Well if this weather continues (unlikely) we can spend the day on the beach and the evening in the Atkinson Gallery.
‘Letters’ is curated by Craig Atkinson and previews on Friday April 20th 19-20.00.
The exhibition features work by artists from across the world who use text or writing in some form, somewhere within their work. The show includes a wide variety of work, with no one style dominating.
At the same time and in the same place there’s an exhibition of recent work by Amy Russell entitled ‘1989’
Amy Russell’s narrative, autobiographical works combine paint and mixed media with collages of mundane print materials preserved from her day to day life to create striking, evocative and personal imagery. The use of text and typography, cut from newspapers or printed with wooden type blocks, adds a strong graphical element to her compositions, though this too can be seen as a reference to her own history, and her father’s occupation as a printer.
Her figurative work has used imagery of costume-play and ‘dressing up’ to create ambiguous, sinister narratives that work as metaphors for everyday, domestic situations and power struggles within relationships, and simultaneously comment on changing notions of beauty and glamour.

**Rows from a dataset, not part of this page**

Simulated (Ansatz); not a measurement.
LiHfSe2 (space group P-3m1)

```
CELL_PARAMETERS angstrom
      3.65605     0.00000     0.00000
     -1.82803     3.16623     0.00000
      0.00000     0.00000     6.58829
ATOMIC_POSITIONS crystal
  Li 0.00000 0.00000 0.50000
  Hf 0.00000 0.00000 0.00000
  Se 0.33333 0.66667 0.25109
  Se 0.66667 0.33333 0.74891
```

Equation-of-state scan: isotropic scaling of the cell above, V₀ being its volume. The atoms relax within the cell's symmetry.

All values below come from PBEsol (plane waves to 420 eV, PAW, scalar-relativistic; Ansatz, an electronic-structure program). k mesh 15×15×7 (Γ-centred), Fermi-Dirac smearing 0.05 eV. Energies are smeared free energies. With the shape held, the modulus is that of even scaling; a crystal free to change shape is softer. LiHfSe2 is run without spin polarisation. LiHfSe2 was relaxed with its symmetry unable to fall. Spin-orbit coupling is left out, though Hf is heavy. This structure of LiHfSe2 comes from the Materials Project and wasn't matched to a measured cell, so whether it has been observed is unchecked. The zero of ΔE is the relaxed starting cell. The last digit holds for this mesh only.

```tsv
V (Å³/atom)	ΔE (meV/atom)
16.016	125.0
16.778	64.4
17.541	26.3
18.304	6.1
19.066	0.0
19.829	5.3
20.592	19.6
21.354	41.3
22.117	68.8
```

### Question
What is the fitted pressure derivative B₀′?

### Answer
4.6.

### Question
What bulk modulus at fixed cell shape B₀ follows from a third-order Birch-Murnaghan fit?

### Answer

Her current work, which has the collective title ‘1989’, is non-figurative with a greater use of collage. The ‘1989’ pieces are reflections on the themes of memory, nostalgia, the point between childhood and adulthood, the connections we form with particular places, and the sites where rites of passage into maturity are enacted.
These collages reconfigure the sketches and ephemera found in the artist’s own notebooks from that period (tickets from buses, gigs and the cinema, sweet wrappers, magazine clippings, scraps of paper with phone numbers) alongside maps and new elements. Paint clouds over and obscures details, foregrounding others.
These works are about the moments, the autobiographical details, that the component elements represent, but they are also about the processes whereby those memories are themselves adapted, edited and shaped into a coherent personal history.
The integration of juvenilia from the artist’s sketchbooks within collages created by her adult self also works also works to produce a reflective commentary on her own artistic development.